I know we’ve now left Halloween far in the past, but for horror fanatics like myself, that’s no reason to stop pretending Halloween isn’t 365 days a year. And since its Halloween (still) It seemed like a perfect idea to jump into a holiday themed book, like the Archie Halloween Blowout 2012, for example.
In my youth I never enjoyed Archie books. I grew up in impoverished neighborhoods, many of which were not predominantly white. I never had any issues with the life I lived as a child. I had my bad days and I ran into trouble from time to time, but I had caring parents, I had trustworthy friends, and I ate a few meals a day. But growing up in the environment I grew up in always made Archie comics look like total and complete jokes. I mean, really, who the hell lives such privileged and financially sound lives?
Who talks the way these cheeseball kids talk?
By god, who dresses them?
Riverdale folk. That’s who.
The thing is, now that I’m an aging father of three I want my kids living the closest thing imaginable to a Riverdale lifestyle. Those kids had it made. A bad day meant stubbing your toe, or getting a B+ on your report card. Let my kids live that lifestyle, they’ll probably end up much better off than I have.
And the whole point behind this rant is, now that I can see that lifestyle as a radically different alternative to the one I knew, and now that I’d much rather see my kids living that kind of lifestyle as opposed to the kind I lived, I can actually relate to the book in a way I never imagined. And even better, I can enjoy it, thoroughly. It’s no longer a joke to me… oddly enough, it’s closer to a dream.
Speaking of dreams, the troubles that surface for Archie and the gang throughout these brief Halloween tales are pretty dreamy. Costume conflicts and unexpectedly successful gags are just a few of the ideas toyed with in the collection, and the innocence of it all reminds the reader of a time when Halloween was different. In 2017 Halloween is every bit as much the festive bash for adults that it is for children. There’s a house party stuffed full of 30-somethings on every block, and drunken party goers are more frequently stumbled upon than little ones donning superhero outfits lugging around half-filled bags of candy.
That’s life. That’s what happened to Halloween. Except for in these stories, where kids still count for something and innocent scares are as endearing as they are effective. And there’s a lot to enjoy in all of that.

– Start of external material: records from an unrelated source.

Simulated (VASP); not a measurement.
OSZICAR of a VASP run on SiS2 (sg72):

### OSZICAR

In regards to artistic style and narrative style, not much has changed from this collection and a collection you may have picked up 40 years ago, and that too, is pretty darn charming.
All in all, I really, really got a good kick out of this book. It’s about 100 pages, all dedicated to Halloween, all focused on Archie and the gang, all set in a picturesque setting. Even if Archie has never been your bag, now might be a great time to give this little booger a go!